The paper analysed the parliamentary scrutiny of the substantive representation of women (SRW) in UK Governments’ Post-War legislative programmes. The SRW refers to the situation whereby women’s needs and concerns are reflected in policy and law.
Seminar participants heard how women’s representation has been marginalised in UK politics with just 26 legislative proposals concerned with the SRW in 22 King/ Queen’s Speeches 1945-2012 (<1 % of all post-war legislative programme proposals). Notwithstanding the Conservatives’ greater time in office, Labour accounted for 69.2 per cent of the post-war SRW legislative proposals.
Left-party dominance is also a feature of the scrutiny of post-war governments’ legislative programmes - with Labour again responsible for more than two-thirds interventions on the SRW in ‘First Day Debates’ (the plenary scrutiny sessions where opposition and back-benchers critique governments’ plans for the forthcoming parliament).
The study engaged with a core debate in the political science literature, namely the relationship between critical mass and critical actors. In other words, the extent to which the substantive representation of women is driven by the overall presence of women parliamentarians (‘critical mass’) as opposed to the actions of key feminist activists (‘critical actors’).
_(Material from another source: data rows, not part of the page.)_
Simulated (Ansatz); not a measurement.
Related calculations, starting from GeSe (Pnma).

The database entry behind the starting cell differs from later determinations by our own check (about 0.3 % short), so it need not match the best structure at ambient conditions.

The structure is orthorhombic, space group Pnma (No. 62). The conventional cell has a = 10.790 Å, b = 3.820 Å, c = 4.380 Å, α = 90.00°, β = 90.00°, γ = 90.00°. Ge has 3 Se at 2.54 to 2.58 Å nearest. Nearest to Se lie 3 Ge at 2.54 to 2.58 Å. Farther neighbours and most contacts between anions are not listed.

The analysis revealed that whilst the post-war increase in the number of women MPs was a contributory factor (women currently constitute 29% of MPs – compared to 3.8% in 1945), the increased scrutiny of the SRW was principally due to the actions of critical actors. The study also found that there had been a qualitative shift in the nature of scrutiny; MPs have moved from the short interventions arguing the case for equal representation as seen in the immediate post-war years, to more detailed deliberation in recent decades on the precise means by which the SRW may be realised in public policy and law.